I use Translate API to get the native elastic search queries from SQL queries.
At first try, we use the RLIKE query to match a partial word in a sentence.
POST /_xpack/sql/translate
{
"query":
"SELECT * FROM c1s_may_20
WHERE ((clause_number.keyword RLIKE '.*emisión.*' AND level = 'CLAUSE'))
AND data_source IN ('CFR', 'PANAMA', 'FINRA')
ORDER BY clause_number.keyword DESC
LIMIT 10"
}
The translated native query for the above-translated API is as follows:
GET c1s_may_20/_search
{
"size" : 10,
"query" : {
"bool" : {
"must" : [
{
"bool" : {
"must" : [
{
"query_string" : {
"query" : "/.*emisión.*/",
"fields" : [
"clause_number.keyword^1.0"
],
"type" : "best_fields",
"default_operator" : "or",
"max_determinized_states" : 10000,
"enable_position_increments" : true,
"fuzziness" : "AUTO",
"fuzzy_prefix_length" : 0,
"fuzzy_max_expansions" : 50,
"phrase_slop" : 0,
"escape" : false,
"auto_generate_synonyms_phrase_query" : true,
"fuzzy_transpositions" : true,
"boost" : 1.0
}
},
{
"term" : {
"level.keyword" : {
"value" : "CLAUSE",
"boost" : 1.0
}
}
}
],
"adjust_pure_negative" : true,
"boost" : 1.0
}
},
{
"terms" : {
"data_source.keyword" : [
"CFR",
"PANAMA",
"FINRA"
],
"boost" : 1.0
}
}
],
"adjust_pure_negative" : true,
"boost" : 1.0
}
},
"_source" : {
"includes" : [
"amendment",
"amendment_number",
"appendix",
"appendix_name",
"appendix_number",
"chapter_name",
"chapter_number",
"clause_number",
"considerations",
"data_source",
....(continues)
],
"excludes" : [\*]
},
"docvalue_fields" : [
{
"field" : "appendix_id",
"format" : "use_field_mapping"
},
{
"field" : "chapter_id",
"format" : "use_field_mapping"
},
{
"field" : "clause_id",
"format" : "use_field_mapping"
},
{
"field" : "division_id",
"format" : "use_field_mapping"
},
...(continues)
],
"sort" : [
{
"clause_number.keyword" : {
"order" : "desc",
"missing" : "_first",
"unmapped_type" : "keyword"
}
}
]
}
Here, it fails in case insensitive accented search.

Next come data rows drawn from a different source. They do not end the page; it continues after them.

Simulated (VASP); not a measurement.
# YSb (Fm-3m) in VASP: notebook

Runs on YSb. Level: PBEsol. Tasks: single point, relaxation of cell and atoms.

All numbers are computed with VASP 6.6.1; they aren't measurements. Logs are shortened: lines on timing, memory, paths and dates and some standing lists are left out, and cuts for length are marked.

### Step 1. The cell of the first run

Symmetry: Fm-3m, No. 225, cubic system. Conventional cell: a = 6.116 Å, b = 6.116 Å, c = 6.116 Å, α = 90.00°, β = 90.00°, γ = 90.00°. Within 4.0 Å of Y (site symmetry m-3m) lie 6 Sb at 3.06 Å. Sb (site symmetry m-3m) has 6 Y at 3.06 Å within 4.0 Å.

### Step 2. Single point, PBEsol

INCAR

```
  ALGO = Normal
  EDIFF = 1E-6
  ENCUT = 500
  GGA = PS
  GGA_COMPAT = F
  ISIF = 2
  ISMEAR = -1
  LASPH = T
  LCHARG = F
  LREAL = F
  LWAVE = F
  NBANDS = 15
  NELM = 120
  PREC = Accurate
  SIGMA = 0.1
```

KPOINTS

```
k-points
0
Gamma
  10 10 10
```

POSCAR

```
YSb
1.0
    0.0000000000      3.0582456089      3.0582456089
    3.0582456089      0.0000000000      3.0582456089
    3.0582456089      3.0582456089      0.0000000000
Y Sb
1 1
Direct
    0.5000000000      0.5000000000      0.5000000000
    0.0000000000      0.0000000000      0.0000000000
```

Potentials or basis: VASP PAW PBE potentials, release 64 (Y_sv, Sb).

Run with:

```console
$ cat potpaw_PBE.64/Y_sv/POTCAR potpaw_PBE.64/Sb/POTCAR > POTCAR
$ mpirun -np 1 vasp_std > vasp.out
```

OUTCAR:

So, we decided to take on another idea using the multi-match query with phrase_prefix.
The translate API is as follows.
POST /_xpack/sql/translate
{
"query": "
SELECT * FROM c1s_may_20
WHERE (level = 'CLAUSE' AND MATCH('clause_number', 'emisión','type=phrase_prefix'))"
}
It produces the following native elastic search query:
GET c1s_may_20/_search
{
"size" : 1000,
"query" : {
"bool" : {
"must" : [
{
"term" : {
"level.keyword" : {
"value" : "CLAUSE",
"boost" : 1.0
}
}
},
{
"multi_match" : {
"query" : "emisión",
"fields" : [
"clause_number^1.0"
],
"type" : "phrase_prefix",
"operator" : "OR",
"slop" : 0,
"prefix_length" : 0,
"max_expansions" : 50,
"zero_terms_query" : "NONE",
"auto_generate_synonyms_phrase_query" : true,
"fuzzy_transpositions" : true,
"boost" : 1.0
}
}
],
"adjust_pure_negative" : true,
"boost" : 1.0
}
},
"_source" : {
"includes" : [
"amendment",
"amendment_number",
"appendix",
"appendix_name",
"appendix_number",
"chapter_name",
"chapter_number",
"clause_number",
"considerations",
"data_source",
...(continues)
],
"excludes" : [ ]
},
"docvalue_fields" : [
{
"field" : "appendix_id",
"format" : "use_field_mapping"
},
{
"field" : "chapter_id",
"format" : "use_field_mapping"
},
{
"field" : "clause_id",
"format" : "use_field_mapping"
},
{
"field" : "division_id",
"format" : "use_field_mapping"
},
...(continues)
],
"sort" : [
{
"_doc" : {
"order" : "asc"
}
}
]
}
The above query works for case insensitive accented search. But, there is another scenario.
For example,
A document of _id='0'
has a field "clause_number":"El numeral 7, literal d del artículo 2 del Acuerdo No. 5-2011, queda así:"
Another document of _id='1'
has a field "clause_number" : "El artículo 11 del Acuerdo No.005-2011 queda así:"
While searching the above query with the keyword "5-2011"
, it should return both documents, but it fails to return document of _id='1'
as it contains "005-2011"
and returns the only document of "_id":'0'
as we used phrase_prefix
here.
Is there any alternative way to solve this problem which satisfies both the scenarios?